Man sentenced in case involving Pacman
A Washington man was sentenced to up to 10 years in prison for opening fire in a 2007 melee at a Las Vegas strip club that also involved professional football player Adam ”Pacman” Jones, court records show.
Arvin Kenti Edwards of Renton, Wash., was sentenced Thursday for a shooting that wounded two people and paralyzed another. Edwards, 32, was identified by Jones in a police lineup after the shooting. Police argued that Jones met with Edwards after the NFL player was ejected from the Minxx strip club following a brawl. Edwards opened fire minutes later.
Edwards pleaded guilty in September to attempted murder in an arrangement that means he didn’t admit guilt but acknowledged prosecutors could prove a case against him. He could have faced up to 186 years in Nevada state prison if convicted of the seven felony charges he initially faced, including attempted murder, battery with a deadly weapon causing substantial bodily harm and being an ex-felon in possession of a firearm.
Edwards could become eligible for probation or released after serving four years, said Tess Driver, an aide to the Clark County district attorney. Edwards has already served roughly three years, and could be released in 2012.
Edwards’ lawyer had argued that police arrested the wrong man based on the word of a troubled sports figure whose account of an NBA All-Star weekend fight inside the club and the shooting outside couldn’t be trusted.
”We’ve always been of the opinion that he was not guilty in this case,” his lawyer Casey Landis told The Associated Press on Friday. ”It’s not a deal we wanted to take.”
The risk of fighting the case, however, was too high, Landis said.
”I’ve also seen things go horribly wrong on jury trials,” Landis said. ”If we lose the trial he is probably looking at 30, 40 years minimum.”
Landis also complained that prosecutors were too soft on Jones.
”They treated him with more respect than I’ve seen most people get,” Landis said. ”The evidence in the case was pretty clear that whoever the shooter was, Mr. Jones was affiliated with him.”
Jones’ lawyer did not respond to a request for comment.

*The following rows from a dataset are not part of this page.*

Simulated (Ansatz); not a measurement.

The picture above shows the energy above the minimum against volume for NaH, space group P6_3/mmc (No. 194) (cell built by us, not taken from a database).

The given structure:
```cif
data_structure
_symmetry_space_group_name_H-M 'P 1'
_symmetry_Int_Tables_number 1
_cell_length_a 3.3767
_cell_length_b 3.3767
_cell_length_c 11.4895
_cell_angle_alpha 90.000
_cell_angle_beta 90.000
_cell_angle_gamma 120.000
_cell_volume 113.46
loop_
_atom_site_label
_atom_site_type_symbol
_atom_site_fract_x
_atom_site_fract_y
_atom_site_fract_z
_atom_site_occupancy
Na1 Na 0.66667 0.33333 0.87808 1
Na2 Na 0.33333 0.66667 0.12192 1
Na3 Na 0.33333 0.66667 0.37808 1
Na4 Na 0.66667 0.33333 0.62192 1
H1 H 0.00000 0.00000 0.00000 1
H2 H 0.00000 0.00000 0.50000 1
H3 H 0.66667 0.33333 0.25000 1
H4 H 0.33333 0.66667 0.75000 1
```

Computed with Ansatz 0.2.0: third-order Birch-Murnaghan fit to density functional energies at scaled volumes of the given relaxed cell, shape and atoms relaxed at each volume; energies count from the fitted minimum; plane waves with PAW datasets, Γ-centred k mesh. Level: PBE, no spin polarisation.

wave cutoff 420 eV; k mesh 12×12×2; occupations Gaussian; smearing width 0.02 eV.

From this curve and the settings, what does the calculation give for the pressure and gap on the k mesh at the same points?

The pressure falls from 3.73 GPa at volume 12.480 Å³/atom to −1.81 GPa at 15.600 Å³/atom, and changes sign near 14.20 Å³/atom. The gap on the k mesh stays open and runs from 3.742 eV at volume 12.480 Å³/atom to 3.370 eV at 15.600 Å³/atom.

Police claimed Jones instigated the incident by throwing money onto a stage and then becoming angry when strippers picked up the bills. Jones and his entourage were consequently kicked out of the club. A bouncer, Tommy Urbanski, was left paralyzed from the waist down from the shooting. Urbanski did not return a request for comment Friday.
A co-defendant with Jones, Robert Reid, 31, pleaded no contest to misdemeanor conspiracy to commit disorderly conduct in the shooting. A sentencing hearing has been scheduled for Aug. 25.
Jones, 27, pleaded no contest in December 2007 in Las Vegas to conspiracy to commit disorderly conduct, a misdemeanor, after agreeing to testify in the case. He was sentenced in February to probation and 200 hours of community service under the plea deal. The sentence also required Jones to undergo random drug testing. Jones has denied having a role in the shooting.
Prosecutors are investigating whether Jones violated his probation following his arrest last month in Cincinnati after he allegedly tried to pull away from police after he was accused of shouting profanities in a bar. He faces misdemeanor charges of disorderly conduct while intoxicated and resisting arrest. Jones has denied the allegations and his lawyer has said the charges may have to be dropped. If the evidence shows Jones has violated his probation, an arrest warrant will be issued, Driver said.
A spokesman for the Cincinnati prosecutor’s office said Friday that the case is ongoing and a pretrial hearing had been scheduled for Aug. 11.
The football player was suspended after the shooting and traded from the Tennessee Titans to the Dallas Cowboys. He is now a cornerback for the Cincinnati Bengals. Team officials said last week that Jones hasn’t been able to fully practice because of a neck injury.